An aggravated assault occurred if a person “commit[ed] assault” and used “(a) a dangerous weapon . . . or (b) other means or force likely to produce death or serious bodily injury.” Id. § 76- 5-103(1).

And an assault was “(a) an attempt, with unlawful force or violence, to do bodily injury to another; (b) a threat, accompanied by a show of immediate force or violence, to do bodily injury to another; or (c) an act, committed with unlawful force or violence, that cause[d] bodily injury to another or create[d] a substantial risk of bodily injury to another.” Id. § 76-5-102(1) (2012).

[10] The relevant statutory language provides, “A person commits aggravated sexual assault if: (a) in the course of a rape . . . or forcible sexual abuse, the actor: (i) uses, or threatens the victim with the use of, a dangerous weapon” or “(ii) compels, or attempts to compel, the victim to submit to rape . . . or forcible sexual abuse[] by threat of kidnap[p]ing, death, or serious bodily injury to be inflicted imminently on any person.” UTAH CODE § 76-5-405(1).

“A person commits rape when the actor has sexual intercourse with another person without the victim’s consent.” Id. § 76-5­402(1).

“A person is guilty of sexual battery if the person, under circumstances not amounting to” rape, forcible sexual abuse, attempted rape, or attempted forcible sexual abuse, “intentionally touches, whether or not through clothing, the anus, buttocks, or any part of the genitals of another person, or the breast of a female person, and the actor’s conduct is under circumstances the actor knows or should know will likely cause affront or alarm to the person touched.” Id. § 76-9-702.1(1).

[11] As we have reversed the conviction for aggravated sexual assault based on forcible sexual abuse, only the conviction for aggravated sexual assault based on rape remains. Consequently, we analyze Norton’s argument only with respect to the remaining count.

[12] In any event, Norton’s argument does not persuade us that the absence of a special verdict form was plain error. Norton relies on Apprendi v. New Jersey, 530 U.S. 466 (2000) and Alleyne v. United States, 570 U.S. 99 (2013) to argue that in the instance of a tiered sentencing structure, where the jury is instructed on versions of the offense that qualify for more than one tier, a special verdict form is required. But this is an extension of Apprendi and Alleyne. In Apprendi, the United States Supreme Court held that “[o]ther than the fact of a prior conviction, any fact that increases the penalty for a crime beyond the prescribed statutory maximum must be submitted to a jury, and proved beyond a reasonable doubt.” 530 U.S. at 490 (emphasis added). In Alleyne, the Supreme Court extended the same holding to any fact that increases the mandatory minimum sentence. 570 U.S. at 108. And Norton does not explain why Apprendi and Alleyne require a special verdict form under the circumstances here.

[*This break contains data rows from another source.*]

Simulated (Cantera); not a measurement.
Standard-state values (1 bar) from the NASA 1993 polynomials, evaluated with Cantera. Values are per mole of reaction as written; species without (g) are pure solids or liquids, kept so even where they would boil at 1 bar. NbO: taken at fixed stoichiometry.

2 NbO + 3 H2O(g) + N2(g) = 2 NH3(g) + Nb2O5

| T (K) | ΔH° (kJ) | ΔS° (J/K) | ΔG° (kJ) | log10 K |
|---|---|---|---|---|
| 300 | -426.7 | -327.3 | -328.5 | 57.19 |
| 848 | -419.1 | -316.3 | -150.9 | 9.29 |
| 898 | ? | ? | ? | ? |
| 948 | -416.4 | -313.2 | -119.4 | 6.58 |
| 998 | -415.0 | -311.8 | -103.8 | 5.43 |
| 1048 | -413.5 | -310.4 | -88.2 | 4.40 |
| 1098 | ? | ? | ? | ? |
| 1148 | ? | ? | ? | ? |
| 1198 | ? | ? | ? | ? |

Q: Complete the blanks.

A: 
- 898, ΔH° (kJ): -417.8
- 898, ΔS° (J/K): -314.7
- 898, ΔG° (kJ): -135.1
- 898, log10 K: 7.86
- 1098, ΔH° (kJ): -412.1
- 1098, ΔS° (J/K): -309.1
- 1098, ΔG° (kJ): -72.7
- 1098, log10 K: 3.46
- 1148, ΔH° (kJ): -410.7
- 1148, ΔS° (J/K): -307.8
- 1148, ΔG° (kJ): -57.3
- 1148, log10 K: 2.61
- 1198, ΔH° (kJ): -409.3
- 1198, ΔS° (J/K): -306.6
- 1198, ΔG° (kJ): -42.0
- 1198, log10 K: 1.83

[13] To be consistent with LeBeau v. State, 2014 UT 39, 337 P.3d 254, I cite the 2014 version of the statute.

[14] The LeBeau court reasoned that because the provisions within subsection 302(3) (establishing the presumptive sentencing tiers for aggravated kidnapping) state that they are to be imposed “except as provided in Subsection . . . (4)” (the “interests of justice” provision), then courts must always conduct an interests of justice analysis to determine whether subsection (4) applies. LeBeau, 2014 UT 39, ¶ 21. And the court concluded that an “interests of justice analysis” required a judge to consider specific factors as described above, supra ¶ 97.

[15] Without published opinions, it is more difficult to determine how district courts have responded to its requirements.

[16] LeBeau v. State, 2014 UT 39, 337 P.3d 254.

[17] Supra ¶ 105.

[18] See State v. Rowan, 2017 UT 88, ¶ 24, 416 P.3d 566 (Himonas, J., concurring) (explaining, in a concurrence joined by a majority of the court, that “our court declines to revisit established precedent unnecessarily”).